What is sweat equity?

Sweat Equity (also termed “stock for services”) refers to the equity an individual or service provider receives in a business as compensation for contributing (their time, effort, skill and experience) to the business.

In many cases startups have little money to pay for services, staff or resources, so sweat equity is commonly offered as an alternative to cash payment. By leveraging the potential for very high growth and value of the business in the future, equity in the startup can literally be used as real currency today. As such, sweat equity can sometimes substitute the need for business funding in cases where financial capital would otherwise be needed for payment of services, staff or resources.

Sweat Equity may take many forms. For example:

  • When starting a business, founders may determine the amount of ‘sweat’ (time, effort and value) each founder is to put into the business. Founders contributing more ‘sweat’ may receive more equity in the business.

  • When starting a business, some founders might put in financial capital to receive equity while other founders who don’t contribute any financial capital (or contribute less financial capital) may put in sweat equity to receive their share of ownership.

  • When starting a business, or with a startup already running, the business might require a key service, but as a startup it doesn’t have enough funds to pay for the service. So rather than offering financial payment, the business may offer equity in the business as compensation for the service provider’s effort. This could occur with all types of services, some common examples being tech/web development, sales, marketing, legal, accounting, and corporate advisory.

  • With a startup already running, the business might want to bring on more staff, particularly experienced skilled staff, but it doesn’t have the funds to pay market rates for these high value staff. Instead, the business offers equity in the business as compensation. By offering equity compensation, sometimes highly skilled and experienced staff can be brought on for significantly reduced, or even no wages.

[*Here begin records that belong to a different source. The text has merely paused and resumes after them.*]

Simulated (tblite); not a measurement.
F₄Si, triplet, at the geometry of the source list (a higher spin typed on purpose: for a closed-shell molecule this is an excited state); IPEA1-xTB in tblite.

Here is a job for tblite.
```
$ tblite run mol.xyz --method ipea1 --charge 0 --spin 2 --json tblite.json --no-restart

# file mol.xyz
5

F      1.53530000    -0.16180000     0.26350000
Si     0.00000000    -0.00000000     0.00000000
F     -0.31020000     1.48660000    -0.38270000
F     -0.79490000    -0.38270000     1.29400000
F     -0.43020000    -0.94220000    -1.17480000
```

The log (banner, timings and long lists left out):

Some key points to note about Sweat Equity:

1. The value of an early stage startup (without an exit option) is all based on its potential. Equity in a startup that has very high potential can be worth a lot, and it can often ‘buy’ a lot offering sweat equity. Equity in a startup that isn’t very high potential isn’t worth as much, so it can’t ‘buy’ as much.

2. The potential of a startup is highly subjective. Sweat equity can be used to ‘pay’ for services and resources but only if the individual or service provider believes in the potential value of the business.

This might be a suitable alternative to funding in cases where that service is a major component of starting up or growing the business (for example website or tech development) and funding would otherwise be needed to pay for the service.